I recently received an envelope in the mail. It was rather plain and lacked much excitement. Yet it was intriguing in the sense that I was not sure what it contained. It was addressed to me personally and resembled a letter someone would receive at overnight camp. I studied the envelope for a minute or so and then opened it up. Inside, was nothing more than a junk marketing letter from a magazine we once advertised in years back. I studied it a little longer, admired the personalization of the message and then tossed it into the garbage. The entire process from letter in hand to garbage can lasted about 45 seconds.
Later that day, I received an email from another industry trade publication with the subject “One-Day remaining to advertise.” Faster than I could ever dream of throwing something in the trash, this email was quickly placed into my virtual trash bin.

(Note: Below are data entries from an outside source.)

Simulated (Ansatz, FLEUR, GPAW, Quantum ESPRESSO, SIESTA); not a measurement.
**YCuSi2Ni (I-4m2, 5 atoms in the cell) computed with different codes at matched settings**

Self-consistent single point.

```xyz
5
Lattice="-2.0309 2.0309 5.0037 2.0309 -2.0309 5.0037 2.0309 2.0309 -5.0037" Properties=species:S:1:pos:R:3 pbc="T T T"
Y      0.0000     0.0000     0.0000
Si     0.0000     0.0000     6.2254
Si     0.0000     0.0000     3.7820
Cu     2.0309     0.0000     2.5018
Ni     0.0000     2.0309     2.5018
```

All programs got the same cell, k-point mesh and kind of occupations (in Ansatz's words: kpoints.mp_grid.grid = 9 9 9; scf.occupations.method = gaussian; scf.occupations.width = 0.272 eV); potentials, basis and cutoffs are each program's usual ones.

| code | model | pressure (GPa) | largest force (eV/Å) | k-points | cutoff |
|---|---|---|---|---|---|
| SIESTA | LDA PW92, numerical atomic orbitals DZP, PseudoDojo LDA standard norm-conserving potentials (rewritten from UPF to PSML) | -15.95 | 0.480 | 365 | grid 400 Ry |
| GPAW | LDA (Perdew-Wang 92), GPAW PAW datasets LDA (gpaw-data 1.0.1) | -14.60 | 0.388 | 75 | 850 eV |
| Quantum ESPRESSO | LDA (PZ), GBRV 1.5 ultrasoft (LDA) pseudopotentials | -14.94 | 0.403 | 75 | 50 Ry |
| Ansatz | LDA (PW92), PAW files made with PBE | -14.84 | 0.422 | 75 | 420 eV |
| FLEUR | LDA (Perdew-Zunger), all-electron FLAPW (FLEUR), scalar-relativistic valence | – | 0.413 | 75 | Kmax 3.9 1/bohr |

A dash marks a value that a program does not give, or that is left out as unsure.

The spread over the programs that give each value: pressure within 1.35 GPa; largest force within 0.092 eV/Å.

I remember the name of the publication company that sent the direct mail. I even remember exactly what the envelope looked like. On the other hand, I don’t even remember who the email came from and what the body of it said if anything at all. In fact, I never saw the body of the message. In a time of oversaturated cluttered online marketing, are we at the point where “old-fashion” direct marketing is more impactful?
Of course, direct snail mail is more expensive and uses more resources than shooting off an email blast. But consider the impression it leaves on the potential consumer. Also, consider the level of distraction the receiver has when they receive an email as opposed to their concentration level or better yet their lack of distraction when it arrives as paper mail. When a junk email arrives it sometimes never even reaches the inbox but rather it goes directly into their spam folder. At least with regular mail, some effort and involvement is required to discard it.
“Marketing messages should target customers at times when they are unoccupied, perhaps even actively seeking some sort of information to process. Consider, for example, an airplane on the landing path into an airport. Sitting upright, with in-flight entertainment and electronic devices switched off, passengers have little to do but to look out of the window and wait for the aircraft to land.” (http://online.wsj.com/article/SB122427109679945225.html)
And that article was written nearly four years ago. So are we at the point where opening the ominous looking letter, albeit the same message as the email, is now not only the road less traveled, but also now the preferred one?